Lao People's Democractic Republic

Continued macroeconomic stability was accompanied by moderate economic growth in 2001 as the benefits of past reforms became evident. Inflation was significantly lower than in previous years and the fiscal situation began to improve. The outlook is positive, with continued prudent macroeconomic management and potential large-scale investment contributing to the overall picture.

Macroeconomic Assessment

Economic performance in the Lao People’s Democratic Republic (Lao PDR) remained steady in 2001 in the face of slower global and regional economic growth. GDP growth was estimated at 5.5%, a decline from 5.9% in 2000. Slower export and agriculture sector growth and limited FDI offset the benefits of a substantial drop in inflation, greater macroeconomic stability, and a strong improvement in tourism.

Figure 2.8: Inflation Rate, Lao People's Democratic Republic, 1997-2001

Growth in 2001 was well balanced as agriculture, industry, and services all reported moderate rises in output. Agriculture, which employs around 85% of the population and accounts for about half the economy, grew at an estimated rate of 3.9% during the year. This represents a slowdown after several years of strong expansion, led by extensive investment in irrigation and increased (albeit informal) cross-border trade in agricultural commodities with neighboring Thailand. Industry remained the fastest-growing sector, with construction and garments playing a key role. The services sector, which accounts for about a quarter of the economy, also saw steady growth of around 6% in 2001. Tourism continued to play an important role, contributing both to GDP growth and the balance of payments. Tourism has strengthened steadily every year since the mid-1990s.

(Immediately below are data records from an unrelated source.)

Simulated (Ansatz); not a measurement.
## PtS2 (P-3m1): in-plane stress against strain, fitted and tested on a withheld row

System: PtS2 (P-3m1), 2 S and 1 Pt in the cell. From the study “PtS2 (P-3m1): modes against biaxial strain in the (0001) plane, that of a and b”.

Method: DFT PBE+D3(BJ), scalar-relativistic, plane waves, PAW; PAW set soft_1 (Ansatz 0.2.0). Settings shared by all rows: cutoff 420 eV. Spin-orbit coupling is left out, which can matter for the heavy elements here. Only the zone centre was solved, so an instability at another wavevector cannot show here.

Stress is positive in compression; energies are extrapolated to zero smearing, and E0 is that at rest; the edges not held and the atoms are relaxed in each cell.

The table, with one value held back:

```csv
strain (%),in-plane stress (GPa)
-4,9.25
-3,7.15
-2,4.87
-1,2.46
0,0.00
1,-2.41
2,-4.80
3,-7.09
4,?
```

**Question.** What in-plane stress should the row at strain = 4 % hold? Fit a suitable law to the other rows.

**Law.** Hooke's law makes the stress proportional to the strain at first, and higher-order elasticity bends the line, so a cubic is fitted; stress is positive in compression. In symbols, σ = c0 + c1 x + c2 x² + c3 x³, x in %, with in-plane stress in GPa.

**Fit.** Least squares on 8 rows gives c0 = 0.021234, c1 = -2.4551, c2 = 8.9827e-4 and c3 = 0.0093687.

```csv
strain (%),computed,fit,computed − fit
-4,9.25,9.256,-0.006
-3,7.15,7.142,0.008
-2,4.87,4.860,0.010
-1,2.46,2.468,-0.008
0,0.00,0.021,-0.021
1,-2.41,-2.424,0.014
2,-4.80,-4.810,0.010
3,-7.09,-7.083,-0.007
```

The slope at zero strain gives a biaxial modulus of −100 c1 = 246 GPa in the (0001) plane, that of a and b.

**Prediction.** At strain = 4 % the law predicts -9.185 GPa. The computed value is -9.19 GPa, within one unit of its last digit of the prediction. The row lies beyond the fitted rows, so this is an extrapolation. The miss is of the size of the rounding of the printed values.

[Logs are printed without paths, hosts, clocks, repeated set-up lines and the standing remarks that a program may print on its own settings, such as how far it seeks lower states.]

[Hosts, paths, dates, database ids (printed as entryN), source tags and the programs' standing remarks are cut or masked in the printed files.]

As a result of continued sound macroeconomic management, prices became more stable. Inflation was reported at 7.8% in 2001 (Figure 2.8), below the Government’s target of 10%. This represents a significant reduction from the very high inflation rates in 1998 and 1999 and is one of the lowest rates of price increases since the economy reopened to the outside world in 1986. The kip depreciated by 13.7% against the US dollar in 2001 from its level in 2000.

The external front was stable: the trade deficit remained constant at about 13% of GDP, while the current account deficit increased slightly to 7.2%. Exports remained firm at around $425 million. Leading exports included timber and wood products, electricity (from hydropower plants), and garments. Unregistered cross-border trade in agricultural commodities with Thailand was also significant. In 2001, foreign investment was estimated at $30 million, below the levels in previous years, which often exceeded $100 million a year. Foreign currency reserves remained steady in 2001 and at the end of the year were sufficient to cover 2.5 months of imports.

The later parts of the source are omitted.